Grimm was smiling when he said it, but there’s no reason to doubt him.
As DJ KevyKev, he has co-hosted the goth dance night CHURCH for nearly two decades, plus a larger “companion” event, Cathedral, for around 10 years.
But the 57-year-old Grimm offered the look into his heart of darkness as a way to bolster his goth bona fides, after jokingly being asked about his look.
“I guess, aesthetically, I am a failed goth,” Grimm said during an interview at a Short North watering hole. “I have no piercings, visible or otherwise, and I don’t usually wear makeup. But I am dressed head-to-toe in black, although I might be one of only four people who wear sneakers (to CHURCH).”
Grimm said he’s been DJ-ing events since his college days in the mid-80s, starting at Mean Mr. Mustard’s on the Ohio State University campus. He’s worked with a bunch of partners at a litany of venues, most of them Downtown.
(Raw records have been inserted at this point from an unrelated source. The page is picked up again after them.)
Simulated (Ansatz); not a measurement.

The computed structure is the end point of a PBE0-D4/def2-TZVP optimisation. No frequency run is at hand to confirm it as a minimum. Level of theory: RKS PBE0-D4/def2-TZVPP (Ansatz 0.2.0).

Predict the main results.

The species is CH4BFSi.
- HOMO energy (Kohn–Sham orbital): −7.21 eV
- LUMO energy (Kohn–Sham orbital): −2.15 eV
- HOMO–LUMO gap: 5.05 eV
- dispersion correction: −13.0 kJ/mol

“I never really took a break. There was a time when I did six nights a week,” Grimm said.
Eventually, he joined Travis Boggs (aka dj broken boy), starting CHURCH at the original Outland location.
Over the years, their events have developed some signature traditions, too, often driven by the crowd.
“Our crowd loves to sing along,” Grimm said, “so 80 percent or more of the tracks we use have words.”
Since the closing of the second iteration of Outland, the goth scene has been without a regular home, although the scene now knows Cathedral is at Ace of Cups and CHURCH is at Spacebar. Grimm noted that those are live music venues that have added a dance night to their lineups, rather than a formal dance club.
“Travis and I have what we need to turn any venue into what we want,” Grimm said with the confidence of a veteran event host. “And we’ve just grown and grown, so not having a ‘home’… while we miss Outland, it’s more about the people than the space.”
Grimm, like Francis, appreciates the intergenerational aspect of the scene, and what he called the “lack of clique-iness.”
In fact, he said the better other goth nights do, the better it is for his event, for the whole scene.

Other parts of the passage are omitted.